Pride Weekend and my Parents
My dad has no idea that it’s Pride weekend, but this morning began with some sagely advice over coffee:
“Do what you love, and love who you love. I’m proud of you already.”
I’m the oldest child and a first and a half generation immigrant to the United States, and my parents were very young when they had me. I’m starting to realize what that means.
When I came out to my parents, they reacted with a lot of fear. I initially misinterpreted that fear as homophobia, that they didn’t understand or were afraid of my sexual orientation.
As it turns out, they were just reacting out of fear for my life. They came to the United States when I was a baby. My mother was 22 - she was my age. Speaking very little English and having to figure out how to support a family in the United States, they experienced an incredible amount of racism and anti-immigrant sentiment in their first few years in Minnesota. They wanted their sons to grow up as Americans, speaking the language and understanding the culture so we wouldn’t have to go through all of that in our own lives. Perhaps then, our identities would not be so politicized and we could go about our lives in peace.

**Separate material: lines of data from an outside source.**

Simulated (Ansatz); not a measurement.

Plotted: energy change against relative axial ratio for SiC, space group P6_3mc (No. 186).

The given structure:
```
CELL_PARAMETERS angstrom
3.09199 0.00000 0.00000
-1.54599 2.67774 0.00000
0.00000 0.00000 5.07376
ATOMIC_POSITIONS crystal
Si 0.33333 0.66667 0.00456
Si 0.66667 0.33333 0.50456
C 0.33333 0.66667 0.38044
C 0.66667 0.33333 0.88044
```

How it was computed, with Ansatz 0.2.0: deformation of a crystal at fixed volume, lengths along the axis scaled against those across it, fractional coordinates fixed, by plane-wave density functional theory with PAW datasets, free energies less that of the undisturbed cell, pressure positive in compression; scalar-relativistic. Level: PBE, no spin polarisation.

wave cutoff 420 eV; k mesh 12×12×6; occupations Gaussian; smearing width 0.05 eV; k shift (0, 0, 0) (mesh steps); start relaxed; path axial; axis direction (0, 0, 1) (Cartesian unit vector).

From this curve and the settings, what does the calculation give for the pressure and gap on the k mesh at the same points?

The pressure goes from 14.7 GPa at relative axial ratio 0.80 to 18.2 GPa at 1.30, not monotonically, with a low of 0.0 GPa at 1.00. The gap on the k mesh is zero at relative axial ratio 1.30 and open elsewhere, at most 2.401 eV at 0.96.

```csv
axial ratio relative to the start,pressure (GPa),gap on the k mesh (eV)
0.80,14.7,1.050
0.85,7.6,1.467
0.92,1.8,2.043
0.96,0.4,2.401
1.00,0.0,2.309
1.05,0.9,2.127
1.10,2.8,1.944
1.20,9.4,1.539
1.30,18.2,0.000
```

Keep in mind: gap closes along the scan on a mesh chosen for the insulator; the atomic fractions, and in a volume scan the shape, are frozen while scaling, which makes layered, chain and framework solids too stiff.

And so my coming out was met with an exasperation, a sudden resurfacing of a fear that they thought to be long-buried. Just when they thought their boys could be free to navigate the American cultural landscape as full-fledged, respected citizens, another identity pops up that would relegate their older son to second-class status in the eyes of a lot of people.
They spent much of our childhoods being a little controlling, and there had been a hefty bit of tension between us back then. My parents had only just gotten comfortable with me when I went to high school. When we were little, they were worried that either of their sons could be the next Vincent Chin. Just when that fear subsided, it was replaced with a fear that I could be another Matthew Shepard. That’s why they were afraid and angry - we live in an area where the school district experienced eight LGBT-related student suicides in two years (2010-2011). My neighbors and peers tended to be white, religious, Christian conservatives. They know that.
It’s been a few years, and things have settled down a bit. But before every time I apply for a job, before every time I go out, before every time I go on a trip, my dad takes me aside for a chat. He warns me that the world is a dangerous place for me. He tells me to protect myself, to keep secrets. He’ll spend a good forty minutes reiterating that the world is dangerous and that I could find myself at the mercy of people who will hate me.
I used to get so sick of the ‘soliloquy of imminent doom.’ I’d heard it hundreds of times over the years, and as a teenager the repetition came off as condescension. Nowadays, I can see the weariness in his eyes as he’s telling me all this. My dad is a powerful man - a master kickboxer and tournament champion several times over in his youth, he’s accustomed to taking on the world as a fighter, and he has the scars and the physique to prove it. But when he talks to me before every time I leave the house, he looks so feeble.
He’s not lecturing me - he’s imploring me. He is begging me to do everything that I can to come home safe because he knows he’s completely powerless to protect me like he used to.